Amy Richardson playing Kathy Selden, the stage actress, disdainful of the movies, who finds herself working with Lockwood at Monumental Pictures, is also blessed with a beautifully compelling singing voice. 'You Are My Lucky Star' is tremulously exquisite.
But, superb romantic leads though they both are, there can be no show-stealers in a production owned so firmly and committedly by this multi-talented cast.
Everyone stands out, almost equally. Stephane Anelli plays Cosmo, Lockwood's old song-and-dance partner, in a perpetual sizzle of jokey, campish hyperactivity. Paul Dexter does an acutely authentic slow burn as Roscoe Dexter, the movie director, while Vicky Binns comes perilously close to outshining everyone with her performance as the peroxide blonde movie star with a voice vase-shatteringly at odds with her silent screen image.

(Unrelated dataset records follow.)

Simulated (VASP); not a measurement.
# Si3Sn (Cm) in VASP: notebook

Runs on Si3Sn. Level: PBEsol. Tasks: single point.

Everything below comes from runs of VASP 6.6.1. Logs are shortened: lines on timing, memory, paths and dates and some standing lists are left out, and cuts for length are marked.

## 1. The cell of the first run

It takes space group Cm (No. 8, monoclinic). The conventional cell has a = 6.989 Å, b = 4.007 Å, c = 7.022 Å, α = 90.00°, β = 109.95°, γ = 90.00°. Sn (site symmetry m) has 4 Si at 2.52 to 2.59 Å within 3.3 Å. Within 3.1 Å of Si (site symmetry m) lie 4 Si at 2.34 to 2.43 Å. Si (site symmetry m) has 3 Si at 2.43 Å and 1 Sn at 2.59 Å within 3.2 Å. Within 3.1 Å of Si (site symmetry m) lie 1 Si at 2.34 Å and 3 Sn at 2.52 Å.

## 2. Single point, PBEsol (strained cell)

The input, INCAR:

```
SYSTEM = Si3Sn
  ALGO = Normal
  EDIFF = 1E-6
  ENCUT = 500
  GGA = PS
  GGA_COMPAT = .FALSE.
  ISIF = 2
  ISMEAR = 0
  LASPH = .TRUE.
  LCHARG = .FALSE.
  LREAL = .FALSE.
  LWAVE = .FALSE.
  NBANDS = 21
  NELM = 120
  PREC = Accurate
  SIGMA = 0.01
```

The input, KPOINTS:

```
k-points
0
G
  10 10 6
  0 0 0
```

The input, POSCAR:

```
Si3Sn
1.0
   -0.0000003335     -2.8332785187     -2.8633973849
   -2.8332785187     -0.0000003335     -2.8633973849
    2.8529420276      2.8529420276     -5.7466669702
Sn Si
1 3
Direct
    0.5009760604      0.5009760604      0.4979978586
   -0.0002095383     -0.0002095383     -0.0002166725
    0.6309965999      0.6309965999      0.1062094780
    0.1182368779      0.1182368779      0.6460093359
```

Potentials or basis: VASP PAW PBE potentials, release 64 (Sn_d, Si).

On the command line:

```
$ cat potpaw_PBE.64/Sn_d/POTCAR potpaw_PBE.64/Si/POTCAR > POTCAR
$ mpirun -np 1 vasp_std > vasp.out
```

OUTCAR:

Betty Comden and Adolphe Green's screenplay, set in the late 1920s, with Lockwood and Co facing the overturning of their movie fortunes by the arrival of talking pictures, gets a full narrative beauty treatment. Simon Higlett's design, economical yet sumptuous, is in perfect accord with Tim Mitchell's period-enhancing lighting.
But moisture levels really peak when Lockwood sings and dances with such romantic abandon in a whole stageful of rainwater.